Hunter’s Moon presides over Spooky Stories at Sycamore Shoals
Published 3:57 pm Wednesday, November 1, 2023
By Larry N. Souders
On a cool, crisp fall evening, with the near-full Hunter’s Moon casting its glow, people gathered at Watauga Old Fields. Last Thursday evening, they moved within the protective confines of Fort Watauga, reminiscent of their ancestors. While settlers in the late 18th century sought refuge within the fort’s walls, those entering the recreated fort last Thursday came to listen to spine-tingling, eerie, and humorous tales passed down through generations.
Sycamore Shoals once again hosted its annual Scary Stories event, delivering an enchanting evening of storytelling.
Chad Bogart, a co-founder of the Front Porch Storytellers, promptly introduced the evening’s first performer, Catherine Yael Serota. She initiated the night with chilling stories, “The Tell-Tale Seaweed” and “The Wreath in the Graveyard.” Hailing from Asheville, N.C, Serota discovered her passion for storytelling five years ago and has since become a board member of the Asheville Storytelling Circle, North Carolina Storytelling Guild, and an alumna member of the Jonesborough Storytellers Guild.

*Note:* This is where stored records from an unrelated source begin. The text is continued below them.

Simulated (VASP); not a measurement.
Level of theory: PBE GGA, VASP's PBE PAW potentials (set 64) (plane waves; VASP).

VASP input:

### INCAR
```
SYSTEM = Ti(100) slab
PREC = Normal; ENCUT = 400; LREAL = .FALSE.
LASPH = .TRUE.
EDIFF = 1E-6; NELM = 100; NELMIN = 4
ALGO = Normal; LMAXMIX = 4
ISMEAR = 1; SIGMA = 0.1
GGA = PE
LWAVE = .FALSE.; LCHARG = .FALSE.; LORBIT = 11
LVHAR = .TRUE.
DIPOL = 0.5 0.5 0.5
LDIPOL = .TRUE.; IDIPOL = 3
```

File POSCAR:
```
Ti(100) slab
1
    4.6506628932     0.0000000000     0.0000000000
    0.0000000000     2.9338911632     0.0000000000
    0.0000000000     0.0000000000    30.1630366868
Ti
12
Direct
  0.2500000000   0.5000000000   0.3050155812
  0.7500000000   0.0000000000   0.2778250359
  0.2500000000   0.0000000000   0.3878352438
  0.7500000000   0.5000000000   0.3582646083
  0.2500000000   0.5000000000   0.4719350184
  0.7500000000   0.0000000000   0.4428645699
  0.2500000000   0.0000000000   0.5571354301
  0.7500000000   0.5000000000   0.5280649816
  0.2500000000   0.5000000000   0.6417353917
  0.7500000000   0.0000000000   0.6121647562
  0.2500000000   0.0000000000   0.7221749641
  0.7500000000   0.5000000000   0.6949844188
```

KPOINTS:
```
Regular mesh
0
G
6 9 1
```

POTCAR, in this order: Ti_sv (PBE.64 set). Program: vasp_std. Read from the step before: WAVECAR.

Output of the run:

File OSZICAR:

Following was Wallace Shealy, a storyteller well known to the audience. Shealy, from Flag Pond, delighted the crowd with his rendition of “The Magician’s Wife” and “The Boys in the Graveyard.” A champion of the 2010 Bold Faced Liar competition at the Storytelling Arts Center of the Southeast, Shealy has been involved with the National Storytelling Festival for over 30 years.
The evening’s MC, Chad Bogart, took the microphone next and delivered a humorous account of “Grandpa Sees the Devil” and continued with the comically eerie tale of “The Mischievous Girl and the Hideous Creature.” In addition to his master of ceremonies duties, Bogart comes from a family of storytellers and is a character demonstrator and historical interpreter who has appeared at over 50 historic sites across the East Coast.
Another member of the Front Porch Storytellers, Mary Jane Kennedy, shared a pair of her favorite stories, “The Granny Curse” and “Licorice Gum,” both engrossing and spine-chilling. Kennedy’s background in teaching, music, storytelling, and historical research led her to co-found several storytelling groups.
The evening’s final act was the incredible Keith Young, who closed the night with captivating renditions of “The Big Bad Wolf Goes Trick-or-Treating” and “The Big Blue Tree.” A graduate of the East Tennessee State University storytelling program, Young has entertained audiences for over 30 years in the area.
As the event concluded, the audience slowly departed from the fort, as if slightly apprehensive about what awaited them just outside the gate.